I worked as a one-man shop for an extended period of time. Though it was fun to wear a lot of hats, I really missed having a team of people to collaborate with. To cope, I learned to rely on the IRC community at Freenode. Freenode is a great place to bounce ideas off of intelligent people, get help when stuck on a problem, or simply to connect to other human beings. It is fun to give help, and it is a relief to receive it. Since joining Alfresco, I have had a team of brilliant people to work with, so IRC hasn’t been as important. But with my new role overseeing Community Technology, I was asked to moderate our community IRC channel. In my efforts to encourage participation and fend off the trolls (thankfully none yet), I learned about maintaining an IRC channel on Freenode and wanted to share some tips.
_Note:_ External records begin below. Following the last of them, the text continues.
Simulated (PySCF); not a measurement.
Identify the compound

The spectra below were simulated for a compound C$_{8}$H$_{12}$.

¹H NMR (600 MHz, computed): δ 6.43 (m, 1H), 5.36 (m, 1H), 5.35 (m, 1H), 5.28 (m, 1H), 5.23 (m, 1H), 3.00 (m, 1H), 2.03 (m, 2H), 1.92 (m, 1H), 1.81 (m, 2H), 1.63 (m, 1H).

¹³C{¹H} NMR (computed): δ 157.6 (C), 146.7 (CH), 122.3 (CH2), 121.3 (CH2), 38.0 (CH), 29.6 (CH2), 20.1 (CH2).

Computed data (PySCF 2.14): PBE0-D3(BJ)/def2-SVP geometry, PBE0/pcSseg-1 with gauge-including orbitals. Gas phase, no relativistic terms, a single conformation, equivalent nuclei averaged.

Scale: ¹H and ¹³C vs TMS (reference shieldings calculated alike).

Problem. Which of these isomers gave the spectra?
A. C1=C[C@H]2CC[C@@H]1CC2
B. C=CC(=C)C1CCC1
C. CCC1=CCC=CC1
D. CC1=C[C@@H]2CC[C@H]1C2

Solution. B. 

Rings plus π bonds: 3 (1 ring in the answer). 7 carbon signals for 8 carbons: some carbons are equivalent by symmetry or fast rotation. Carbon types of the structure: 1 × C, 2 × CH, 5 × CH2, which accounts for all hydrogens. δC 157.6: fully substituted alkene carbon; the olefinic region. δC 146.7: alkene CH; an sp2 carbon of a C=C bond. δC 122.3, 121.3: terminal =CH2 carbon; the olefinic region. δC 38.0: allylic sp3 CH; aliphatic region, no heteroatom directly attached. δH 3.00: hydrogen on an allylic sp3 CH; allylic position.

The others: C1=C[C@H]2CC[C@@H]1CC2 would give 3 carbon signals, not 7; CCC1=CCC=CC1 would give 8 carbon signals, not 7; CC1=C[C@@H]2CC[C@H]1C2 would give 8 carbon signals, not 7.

IRC is a great way for people who don’t otherwise know each other to meet and interact. There are lots of IRC servers around the net, some of which are juvenile in tone or focused on illegal activity. Freenode is an IRC server with a very specific mission: “to provide discussion facilities for the Free and Open Source Software communities, for not-for-profit organizations and for related communities and organizations”. It is a very friendly place and active moderators keep it comfortable and inviting. It is a great place for people new to a technology to learn the ropes, meet like-minded professionals, and help others.
Pick a client
Which client is best for you depends on your operating system. Here are two places with good lists:
Connect to the server
Configure your client to log into
Register a nick
Registering your nick prevents othemail er people from pretending to be you. On Freenode, you must provide an email to register your nick. That email is only used for password recovery. Your nick will stay registered to you as long as you identify with a password once every 90 days.
- Run this command:
/msg nickserv register <password> <email>
- Then validate your email
You can probably configure your IRC client to automatically identify your nick each time you log in, but if you need to do it manually use this command:
/msg nickserv identify <password>
Sometimes when you lose a connection IRC won’t notice right away. When you try to rejoin your channel, your nick will still be in use and will not be available to you. People often configure their clients to use an alternate nick in these scenarios, usually by appending one or more underscores (_) to their normal nick. You can also connect to a channel using more than one nick simultaneously. This is often used to play a trick or joke in a channel.
Join a channel
Discussions actually happen in a channel. The name of a “Primary Channel” starts with a single hash (“#”) and is discussion forum for a
specific project or community (like Alfresco, or your local LUG). “About
channels” start with a double hash and host conversations about a topic
or subject (for example: ##security). Feel free to join us in #alfresco for a stirring
discussion of social content management!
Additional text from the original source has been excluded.